Don't start it. Volatile has nothing to do with
multithreading and visibility.


Ummm...

extern bool stop;

// thread 1
int i = 0;
while ( !stop ) {
cout << i++ << endl;
}
exit_thread();

// thread 2
// ...
stop = true;
wait_for( thread1 );

Unless 'stop' is declared volatile, the compiler might
rightfully deduce that the code labeled 'thread 1' can't
change the 'stop' variable's contents, and thus move the
variable lookup outside of the loop, makeing the loop
effectivly
if ( !stop )
while ( true )
cout << i++ << endl;
Thus, 'thread 2' blocks infinitely (or just much longer
than needed) in the wait_for() call.

How come you claim that volatile has nothing to do with
multithreading if the usual guideline is to make all data
shared between threads volatile, and even use volatile on
class types to provide a sub-interface that's safe
calling for shared instances?

Marc

Aug 31 '05 #14

P: n/a

Marc Mutz wrote:
Maxim Yegorushkin wrote:
<snip>
Note that if g_pObject is not declared volatile,
there's no guarantee the worker thread would ever see
the switch.
Don't start it. Volatile has nothing to do with
multithreading and visibility.


Ummm...

extern bool stop;

// thread 1
int i = 0;
while ( !stop ) {
cout << i++ << endl;
}
exit_thread();

// thread 2
// ...
stop = true;
wait_for( thread1 );

Unless 'stop' is declared volatile, the compiler might
rightfully deduce that the code labeled 'thread 1' can't
change the 'stop' variable's contents, and thus move the
variable lookup outside of the loop, makeing the loop
effectivly
if ( !stop )
while ( true )
cout << i++ << endl;
Thus, 'thread 2' blocks infinitely (or just much longer
than needed) in the wait_for() call.


This won't happen. There are IO calls after which a compiler can not
assume state of any variables and must reload them from memory.
How come you claim that volatile has nothing to do with
multithreading if the usual guideline is to make all data
There is no such guideline.
shared between threads volatile, and even use volatile on
class types to provide a sub-interface that's safe
calling for shared instances?


Volatile can only prevent compiler reordering and has no effect on
processor ordering. The proper guideline is to use memory barriers. The
subject has already been beaten to death in newsgroups, google groups
for "volatile (multithreading | visibility)".

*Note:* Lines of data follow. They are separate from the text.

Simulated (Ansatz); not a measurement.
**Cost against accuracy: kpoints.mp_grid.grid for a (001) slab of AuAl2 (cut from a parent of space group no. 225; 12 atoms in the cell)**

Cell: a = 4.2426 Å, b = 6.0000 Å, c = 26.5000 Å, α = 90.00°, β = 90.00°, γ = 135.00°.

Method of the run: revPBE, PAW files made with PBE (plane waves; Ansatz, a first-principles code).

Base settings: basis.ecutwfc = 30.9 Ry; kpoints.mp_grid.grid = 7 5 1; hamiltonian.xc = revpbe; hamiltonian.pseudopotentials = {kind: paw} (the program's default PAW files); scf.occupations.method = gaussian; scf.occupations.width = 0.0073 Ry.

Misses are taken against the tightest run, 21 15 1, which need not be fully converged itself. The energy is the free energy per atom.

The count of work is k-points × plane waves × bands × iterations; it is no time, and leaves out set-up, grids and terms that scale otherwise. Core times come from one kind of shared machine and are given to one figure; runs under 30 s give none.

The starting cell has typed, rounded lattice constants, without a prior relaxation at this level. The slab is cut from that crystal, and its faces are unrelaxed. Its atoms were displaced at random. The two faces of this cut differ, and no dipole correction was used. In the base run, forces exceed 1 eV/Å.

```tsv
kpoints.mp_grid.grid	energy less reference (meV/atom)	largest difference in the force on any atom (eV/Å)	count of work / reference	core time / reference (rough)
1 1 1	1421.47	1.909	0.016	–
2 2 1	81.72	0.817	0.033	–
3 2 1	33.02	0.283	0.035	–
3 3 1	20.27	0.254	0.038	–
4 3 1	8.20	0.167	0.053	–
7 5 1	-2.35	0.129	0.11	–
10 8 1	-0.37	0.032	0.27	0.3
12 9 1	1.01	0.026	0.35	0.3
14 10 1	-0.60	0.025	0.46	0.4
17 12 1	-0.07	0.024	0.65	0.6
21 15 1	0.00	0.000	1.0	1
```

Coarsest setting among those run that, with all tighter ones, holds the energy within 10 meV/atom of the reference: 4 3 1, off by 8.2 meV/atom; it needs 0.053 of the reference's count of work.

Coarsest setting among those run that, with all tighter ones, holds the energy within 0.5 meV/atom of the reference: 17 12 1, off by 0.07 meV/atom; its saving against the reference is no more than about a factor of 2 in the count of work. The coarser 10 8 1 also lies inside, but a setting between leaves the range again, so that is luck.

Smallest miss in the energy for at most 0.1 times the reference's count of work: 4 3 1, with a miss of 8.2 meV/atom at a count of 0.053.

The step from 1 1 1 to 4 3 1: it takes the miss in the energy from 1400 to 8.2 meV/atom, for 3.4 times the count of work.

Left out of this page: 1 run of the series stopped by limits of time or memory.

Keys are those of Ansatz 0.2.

For MSVC all Interlocked* and synchronization primitive calls impose
memory barriers. For POSIX threads at least locking/unlocking a mutex,
waiting on a condition variable impose a memory barrier. Volatile is
neither sufficient nor necessary.

I'm not going to elaborate any further, wealth of information is
available in the groups.

Aug 31 '05 #15

P: n/a
Marc Mutz wrote:
How come you claim that volatile has nothing to do with
multithreading if the usual guideline is to make all data
shared between threads volatile, and even use volatile on
class types to provide a sub-interface that's safe
calling for shared instances?


Volatile isn't defined with respect to threading. Also
it's implmentation dependent. So it's not a very useful
thing to present as part of a threading api since there's
no way to know what it means.

As part of implementing a synchronization primative, volatile
might be useful in some situtions as an compiler optimization
directive provided the implementer can determine the compiler's
implementation of volatile. There are other tricks as well.

So, for example, the sychronization primative here would likely be
atomic<*T> which has the right atomicity and acquire semantics.
atomic<*T> would look a lot like the revised JSR-133 Java volatile which
except for spelling isn't the same as C/C++ volatile. C/C++
volatile may or may not be used in the implementation but it
it was it would be internal and not exposed at the api level.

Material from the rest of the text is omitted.